Is there a difference between running a business to ensure you can exit and cashing out one day Vs. running it to keep it forever? Yes there is, the last 24 months. Every owner needs to run a business as if they wanted to cash out one day. The ones who are committed to sell just need to start to execute some key items around 24 months prior to the sale. No guarantees on timing of course, just action items that will change the odds in your favor of selling.

Think of running your business to maximize its potential as an Options Strategy. If successful you are giving yourself the option to sell out one day, even if you never exercise that option.

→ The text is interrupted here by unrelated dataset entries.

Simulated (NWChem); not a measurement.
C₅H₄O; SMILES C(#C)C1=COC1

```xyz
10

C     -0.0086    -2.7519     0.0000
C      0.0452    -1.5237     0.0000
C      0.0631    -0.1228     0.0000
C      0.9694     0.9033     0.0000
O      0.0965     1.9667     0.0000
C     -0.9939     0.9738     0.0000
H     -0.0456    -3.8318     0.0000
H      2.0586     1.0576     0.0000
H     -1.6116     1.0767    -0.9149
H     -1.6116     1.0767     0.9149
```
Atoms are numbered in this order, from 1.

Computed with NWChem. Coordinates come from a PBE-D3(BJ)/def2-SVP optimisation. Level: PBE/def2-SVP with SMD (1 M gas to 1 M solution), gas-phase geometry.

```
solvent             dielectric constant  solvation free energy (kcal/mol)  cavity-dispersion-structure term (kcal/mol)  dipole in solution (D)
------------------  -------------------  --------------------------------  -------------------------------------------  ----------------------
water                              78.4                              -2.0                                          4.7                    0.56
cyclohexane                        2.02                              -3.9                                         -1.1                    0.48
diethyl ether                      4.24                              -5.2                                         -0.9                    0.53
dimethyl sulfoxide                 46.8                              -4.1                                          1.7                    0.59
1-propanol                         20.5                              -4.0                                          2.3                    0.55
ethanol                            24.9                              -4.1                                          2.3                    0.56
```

To emphasize the point here are two lists. The first one is a list of value drivers that underpin the maximizing of your potential. The second list relates to the 24 months prior to sale to ensure the transaction goes smoothly and you ace the due diligence test.

Value Drivers – My Top 10
  1. Web site spells out a compelling story that demonstrates how my life will change with your product.
  2. You are continually increasing market share in your sector, heading towards a top five slot.
  3. Sales and profits are growing at 25% after adding back owner benefits.
  4. You launch successful new products often enough to ensure legacy products don’t dominate sales.
  5. You are driving the business towards significant EBITDA with the potential to hit the $5m to $10m range.
  6. You are managing the dependency on big customers to ensure the impact of losing any one customer is less than 5% of annual revenue.
  7. You are constantly nurturing and recruiting great talent with a blueprint that is repeatable.
  8. The company’s success is no longer dependent on the owner.
  9. Your sales and cash flow forecasting models are getting better over time.
  10. You measure the right metrics to allow you to understand success and failure.
The Exit Strategy Checklist
In addition to these value drivers if you are committed to selling the business, say in the next 2 years, I would suggest the following additional items are worthy of consideration:
  1. Appoint a new resource, advisor, chairman to project manage this related list. e.g. me
  2. Keep the P&L items clean, minimize personal expenses, pay market salaries, and use dividends for toys.
  3. Use a respected auditor with expertise in your sector. File clean, timely accounts in accordance with GAAP.
  4. Ensure all non-core activities are divested.
  5. Consider investing a little more aggressively in innovation and keep it tightly linked to your compelling story. Be brutal about mistakes.
  6. Buyers don’t like a long shareholder tail. Be careful with ESOP schemes and sophisticated structures. Tidy up the shareholder list if possible.
  7. Tax planning: it is never too early to consider the tax position of shareholders and to plan accordingly.
  8. Build a collection of due diligence files over time, covering all the data that acquirers need.
  9. Tidy up IPR, patents, and trademarks as quickly and as efficiently as you can.
  10. Address long-term litigation issues more aggressively.
  11. Regarding key staff, consider reasonable non-competes and incentives surrounding an exit.
  12. Double down on creating a constant buzz around your brand. Customers and acquirers buy for emotional reasons!
  13. Consider more meetings/alliances than usual with the bigger players who may form a buying list one day.
  14. Establish some early realistic expectations on value with all shareholders!
  15. One year prior to your ideal completion date for a sale, appoint a relevant Investment Bank.